“More than what is needed. In gross excess of what is reasonably expected. An excess of something beyond what is required or suitable for a given purpose.” — definition of overkill.
The definition of overkill seems to answer the question of whether there is anything wrong with it. It subtly implies that to solve a problem with a solution that is more than is required is wrong — is inappropriate.
Of course, the definition is silent on what is excess and more to the point, who gets to decide on what the “reasonably expected” solution is.
Overkill takes a bad rap
It suggests that:
- going above and beyond what is required is wrong
- creating an enormous sales solution to a simple problem is wrong
- thinking in volume rather than increments is unproductive
- appropriate sales solutions do only what is required and no more
- to do anything in excess is essentially a squandering of resources; wasting time and money
- extremes are judged with suspicion
- “being excessive” as an individual is an undesirable trait; if you’re not “spot on” with what everyone expects, you’re weird and are avoided
Excess is awesome
Hogwash! I love the concept of excess. It makes sense. It should be respected. In my experience leading sales teams, it has immense rewards to people and sales organizations.
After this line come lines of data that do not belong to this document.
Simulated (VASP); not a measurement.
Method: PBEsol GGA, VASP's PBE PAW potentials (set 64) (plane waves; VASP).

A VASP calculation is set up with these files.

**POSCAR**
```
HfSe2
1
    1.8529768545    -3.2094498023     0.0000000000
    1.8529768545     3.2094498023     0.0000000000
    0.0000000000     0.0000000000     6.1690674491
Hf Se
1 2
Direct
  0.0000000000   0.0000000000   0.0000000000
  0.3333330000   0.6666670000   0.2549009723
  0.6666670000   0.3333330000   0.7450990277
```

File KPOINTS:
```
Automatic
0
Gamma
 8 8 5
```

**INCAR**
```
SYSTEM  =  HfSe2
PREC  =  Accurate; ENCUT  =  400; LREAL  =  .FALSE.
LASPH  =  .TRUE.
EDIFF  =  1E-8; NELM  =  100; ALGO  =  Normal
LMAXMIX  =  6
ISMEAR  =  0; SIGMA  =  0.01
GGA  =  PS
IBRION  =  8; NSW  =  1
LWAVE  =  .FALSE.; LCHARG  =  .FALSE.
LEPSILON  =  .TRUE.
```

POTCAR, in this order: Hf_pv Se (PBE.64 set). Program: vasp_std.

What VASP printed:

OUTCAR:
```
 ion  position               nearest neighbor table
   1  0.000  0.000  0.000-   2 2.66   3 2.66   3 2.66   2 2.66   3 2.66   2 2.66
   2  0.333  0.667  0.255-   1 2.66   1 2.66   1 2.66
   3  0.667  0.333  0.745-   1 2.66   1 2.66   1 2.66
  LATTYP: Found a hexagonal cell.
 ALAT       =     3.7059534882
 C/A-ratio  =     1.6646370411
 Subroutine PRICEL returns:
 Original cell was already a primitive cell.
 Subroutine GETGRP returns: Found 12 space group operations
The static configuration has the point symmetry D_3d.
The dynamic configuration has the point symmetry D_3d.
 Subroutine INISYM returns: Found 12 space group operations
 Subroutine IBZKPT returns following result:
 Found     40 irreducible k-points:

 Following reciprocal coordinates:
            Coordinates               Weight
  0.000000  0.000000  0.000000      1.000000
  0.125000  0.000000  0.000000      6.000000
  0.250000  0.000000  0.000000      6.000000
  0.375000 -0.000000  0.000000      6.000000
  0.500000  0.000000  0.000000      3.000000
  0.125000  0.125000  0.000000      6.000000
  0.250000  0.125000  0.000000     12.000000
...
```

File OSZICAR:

Excess is the notion that organizations need to apply in order to stand apart from their competitors and gain long-term competitiveness. And it’s a concept that should be employed by sales people wanting to enrich their careers and lives.
As consumers though, we face a business environment where excess isn’t employed but deficiency — by minimalist organizations — is.
We call our airline or financial institution and we wait in the call queue for 20-30 minutes for a service rep to take our call.
We relentlessly search the floor of our favorite retail store to find a sales clerk that can help us.
And we waste much of our precious time wandering around the voice answering system of the businesses we engage with trying to talk to the right person.
Technology isn’t the answer
Self serve technologies are being introduced to try and shift demand away from people-intensive activities in an effort to solve this problem as well as to reduce operating costs.
But they won’t solve the entire problem. In fact, many technology-intensive companies offer sophisticated self serve applications to their customers but there STILL is a huge wait problem on their traditional people-based queues.
It seems that despite attempts to substitute higher cost people based processes with technology, consumers are slow to adapt and accept self serve. And the situation is exacerbated by the fact that it is virtually impossible to create a self serve algorithms that define the variety of questions people have when they engage with an organization.
When rising consumer expectations for more and better treatment meet the organizational minimalist mentality, something has to give.
Smart organizations will accept that unless they get on the overkill train their performance and long-term profitability is at risk. Consumers will naturally gravitate to those that provide MORE — not less — of what they want.
They don’t care that a company may have a cost problem. They expect leadership to go figure it out!
As an aside, organizations that can’t deliver excess service and still have attractive margins are not giving their customers strong enough reasons to do business with them.
The minimalist attitude must go
These 5 actions will give your journey to move from minimalist to overkill a kickstart:
Sales leadership
Recruit overkill sales leaders. Change starts with new decision makers; don’t expect a right angle turn to happen with the leadership team that sponsored a “do less” culture.
Appoint new leaders in those areas where excess thinking is required; be guided by customer feedback.
With this action, it won’t take long to send the message that the winds of change are coming.
Customers
Gather customer feedback on any self-serve applications you have in the sales organization.
Are they being used? Do they meet customer expectations? This information is invaluable for setting priorities for sales operation areas where change is immediately required — must do’s — as opposed to the action that can be taken later when resources permit.
Technology
Shift some planned spending on technology projects to more people-centric functions as a way to fund new initiatives.
Ideally, you want to avoid adding cost to fund excess activity; if you are able to shift expenses from one bucket to another it’s a zero-sum game with no impact on overall operating margins.
Best in class
Benchmark overkill organizations to see how others apply excess sales thinking.
But don’t merely copy the best in the class organization; look for opportunities to go beyond them and establish some strategic advantage. Use your customer feedback as a guide.
Profitability
Be prepared to take a short-term hit on sales operating margins.
Going excess may require additional funds to make it happen even if you are successful in shifting budgets from technology to people. Consider this the ante that needs to be paid now for gains tomorrow.
Overkill isn’t a negative. People who claim it is being proclaimed advocates of tradition and the status quo. Why listen to them?
Overkill is a secret ingredient to securing loyal customers and long-term competitive advantage.
Funny how a kill concept can be critical to survival.